I thought I was ready to write something about art today, but I was wrong. I looked through a dozen “inspiring” quotes on the subject and not a single one of them inspired me. They mostly sounded dry and dusty, clichés from the past without connection to the present much less the future. Or smug.
Perhaps I am in the art doldrums because I have been busy with the upcoming move and have not painted a thing for the past few weeks. Now, my art table and easel are gone, my painting supplies are in boxes in my new home, well away from where I am at the moment.
The joy of painting has become the angst of not painting.
So, in the holiday spirit with so many things happening all at once or within seconds of each other, I’m turning to thoughts of kids and fun and that takes my artist’s mind straight to children’s books and the wonderful artists who illustrate them.
I took a class a few years ago in illustrating children’s books from the wonderful Dana Sullivan and I loved it. Dana is not only a creative illustrator, he’s a gifted teacher.
I spent hours at the big library in my city not in the grown-up and very serious stacks but in the children’s section. I sat on little wooden chairs and browsed the latest, the oldest, the best known, the popular new work and enjoyed every minute of it, even when the real kids in the library stared at the lady on the little wooden chair.
Illustrating children’s picture books is an art in itself to say the least. For one thing, there’s the standard page count to think about. For another, even children’s books have the “page-turner” factor. For yet another, the artist has to see things through the eyes of say a three or four or five-year old and still create something that will not bore a parent to tears by the hundredth read.
Children’s books are a dance between the writer and the artist.
One of my favorites that year was a book titled 17 Things I’m Not Allowed to Do Anymore. The author is Jenny Offill and the illustrator is Nancy Carpenter. Between them they created one of the funniest picture books in a long time. No parent will get bored with this one.

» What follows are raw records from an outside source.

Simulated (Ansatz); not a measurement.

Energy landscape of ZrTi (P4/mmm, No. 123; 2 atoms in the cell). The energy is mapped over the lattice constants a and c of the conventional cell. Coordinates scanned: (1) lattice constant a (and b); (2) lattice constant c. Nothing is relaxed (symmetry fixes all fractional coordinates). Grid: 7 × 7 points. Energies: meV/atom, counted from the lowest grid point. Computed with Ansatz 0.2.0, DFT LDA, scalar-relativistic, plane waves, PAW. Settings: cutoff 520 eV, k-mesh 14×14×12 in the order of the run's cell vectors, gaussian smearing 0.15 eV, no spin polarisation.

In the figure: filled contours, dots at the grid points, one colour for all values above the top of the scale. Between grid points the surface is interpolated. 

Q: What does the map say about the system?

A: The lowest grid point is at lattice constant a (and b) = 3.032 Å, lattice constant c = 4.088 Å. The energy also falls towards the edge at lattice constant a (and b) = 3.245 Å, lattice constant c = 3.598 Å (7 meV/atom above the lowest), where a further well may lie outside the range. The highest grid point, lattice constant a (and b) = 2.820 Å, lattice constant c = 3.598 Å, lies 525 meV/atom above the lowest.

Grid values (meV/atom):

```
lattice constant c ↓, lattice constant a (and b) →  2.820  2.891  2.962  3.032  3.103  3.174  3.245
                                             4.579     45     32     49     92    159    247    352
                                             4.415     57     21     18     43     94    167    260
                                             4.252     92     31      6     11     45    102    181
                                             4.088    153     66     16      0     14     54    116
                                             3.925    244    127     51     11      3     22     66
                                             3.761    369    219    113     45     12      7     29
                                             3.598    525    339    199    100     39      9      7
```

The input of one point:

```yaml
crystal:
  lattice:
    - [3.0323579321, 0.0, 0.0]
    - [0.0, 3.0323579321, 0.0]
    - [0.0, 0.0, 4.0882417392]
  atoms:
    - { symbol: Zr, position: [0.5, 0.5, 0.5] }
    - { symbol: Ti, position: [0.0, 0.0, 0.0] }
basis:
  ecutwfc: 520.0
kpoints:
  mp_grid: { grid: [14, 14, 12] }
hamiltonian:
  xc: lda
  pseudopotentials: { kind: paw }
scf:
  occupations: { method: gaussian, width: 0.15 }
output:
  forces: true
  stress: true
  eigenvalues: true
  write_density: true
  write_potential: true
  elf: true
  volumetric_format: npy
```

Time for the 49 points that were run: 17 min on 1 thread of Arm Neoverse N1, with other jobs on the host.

Seventeen things like not allowed to glue her brother’s slippers to the floor or staple his hair to the pillow or show her underpants to Joey Whipple. The seventeen things will keep you and any children in range laughing, but you don’t have to have kids around to buy children’s books. Some wonderful art is happening in the world of kids.
It’s not all about Picasso and Banksy and Warhol, you know. And there’s nothing smug about it.